When I brought Rachel to Ottawa to present an intensive series of workshops with the local community in 1989, she stayed in my home. Every evening we would discuss what had happened in the workshop that day, her observations interspersed with stories of her own past: her Paris childhood, where artists like Jascha Heifetz and Marc Chagall were not uncommon guests at the dinner table; her early adulthood in New York, where she shared a studio with Jap (Jasper Johns) and Bob (Robert Rauschenberg); her move to Los Angeles after being encouraged by her friend John (Cage)… What was deeply empowering for me was the way she referred to these legendary figures exactly the same way she talked about the participants in the workshops. For her, our ideas, our struggles, our achievements were just as engaging and worthy of consideration as those of her more famous peers. We were all artists, and her stories were generously encouraging lessons from someone who knew too well the challenges of battling insecurity and developing self-respect. She was already close to 50 before the feminist movement taught her that the terms ‘woman’ and ‘artist’ were not mutually exclusive, and so she could be both. Having inhabited self-doubt so thoroughly, one of her greatest skills and gifts as a teacher was encouraging others to believe in themselves and in the possibilities open to them.

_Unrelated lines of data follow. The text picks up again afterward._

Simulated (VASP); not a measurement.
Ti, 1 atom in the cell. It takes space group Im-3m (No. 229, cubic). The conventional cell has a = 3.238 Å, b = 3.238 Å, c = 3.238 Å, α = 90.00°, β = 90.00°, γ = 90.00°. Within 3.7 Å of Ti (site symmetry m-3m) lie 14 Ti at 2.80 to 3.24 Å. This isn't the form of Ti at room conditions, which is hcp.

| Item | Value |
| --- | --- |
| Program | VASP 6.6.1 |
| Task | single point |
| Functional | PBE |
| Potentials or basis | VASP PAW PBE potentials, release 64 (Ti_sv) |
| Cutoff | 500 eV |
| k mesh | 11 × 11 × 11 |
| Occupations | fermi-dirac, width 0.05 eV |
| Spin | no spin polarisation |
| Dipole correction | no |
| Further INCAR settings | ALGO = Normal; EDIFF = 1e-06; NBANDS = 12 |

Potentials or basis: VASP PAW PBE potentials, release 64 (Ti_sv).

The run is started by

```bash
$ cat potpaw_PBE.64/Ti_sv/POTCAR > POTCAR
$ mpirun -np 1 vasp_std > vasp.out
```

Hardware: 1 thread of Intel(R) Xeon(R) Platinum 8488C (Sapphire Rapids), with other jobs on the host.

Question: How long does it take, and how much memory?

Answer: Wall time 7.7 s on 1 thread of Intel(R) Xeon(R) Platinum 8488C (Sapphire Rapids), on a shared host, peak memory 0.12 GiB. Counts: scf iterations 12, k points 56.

Although it was through performance art that she finally achieved a certain level of international fame, her most fundamental inspiration came from Antonin Artaud’s The Theatre and Its Double. Artaud’s book provided the blueprint she needed to craft an original form for her protean talents, which spanned a gamut of disciplines (performer, director, visual artist, writer, teacher). Her technically proficient and dramatically accomplished solo performance works were always richly theatrical: carefully scripted, populated with intense and compelling personas, and offering a dense layering of lighting, projections, soundtracks, costumes and props. At the root of her virtuosity, however, was an array of improvisational techniques and exercises that she had pioneered, which also provided the basis for her classes and workshops. Long before she became a famous performance artist, she was an important figure in California’s experimental underground art scene in the 1950s and ’60s, directing and performing with her improvisational theatre company, Instant Theatre. Those early performances, crafted around the classic literary canon of fairy tales and fables, were never documented, but their legacy continues in the ongoing work of The Rachel Rosenthal Company, an improvisationally based performance art troupe drawn from her students and nurtured through her artistic vision.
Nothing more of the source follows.